Designer/Developer Fiesta – London, 28th September 2012

October 5, 2012

http://www.designersfiesta.co.uk/

I attended the Designer’s and Developer’s Fiesta which is run by Academy Class – a digital media training company that specialises in Adobe training. It’s a 1-day event for digital creatives, focusing on inspirational sessions and workshops.

As our team are in the progress of shifting our focus and skills on mobile development, I was keen to gain as much knowledge and insight I could.

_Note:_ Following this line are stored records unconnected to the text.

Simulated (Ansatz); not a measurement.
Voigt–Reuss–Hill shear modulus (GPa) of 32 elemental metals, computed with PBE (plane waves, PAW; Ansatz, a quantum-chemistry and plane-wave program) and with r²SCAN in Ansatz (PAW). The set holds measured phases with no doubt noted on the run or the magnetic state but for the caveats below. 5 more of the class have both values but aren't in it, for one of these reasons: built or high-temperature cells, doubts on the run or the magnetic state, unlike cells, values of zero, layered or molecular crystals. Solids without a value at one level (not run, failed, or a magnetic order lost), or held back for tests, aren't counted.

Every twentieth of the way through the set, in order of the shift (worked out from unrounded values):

I focused on attending sessions on mobile development, and this seemed to be a popular theme for the event with most sessions standing room only. There was much discussion on developing for different mobile platforms eg. Apple iPhone/iPad, Blackberry, Android-based phones and tablets. iOS for Apple devices, Android SDK and web apps using HTML5/CSS3/javascript.

Apple – Xcode
Language is Objective C
https://developer.apple.com/
https://testflightapp.com/

Android
Language is Objective C
https://developer.android.com/index.html

HTML5
http://jquerymobile.com/
http://www.sencha.com/
http://phonegap.com/
https://build.phonegap.com/

Responsive Design

Designing sites that adapt and respond to different devices – they resize automatically based on screen size of device eg. screen, tablet, mobile

Examples:
http://mediaqueri.es/
http://html.adobe.com/edge/animate/

More information:
http://webdesignerwall.com/tutorials/responsive-design-in-3-steps
http://978.gs/
http://designshack.net/articles/css/5-really-useful-responsive-web-design-patterns/

eLearning

There were some elearning specific sessions too. A workshop on Articulate Storyline showed the potential of this tool; easy to use and can create interactive resources easily using the in-built library and coding tools. One good feature is the option to create your resources specifically for iOS –  iPhones/iPads. 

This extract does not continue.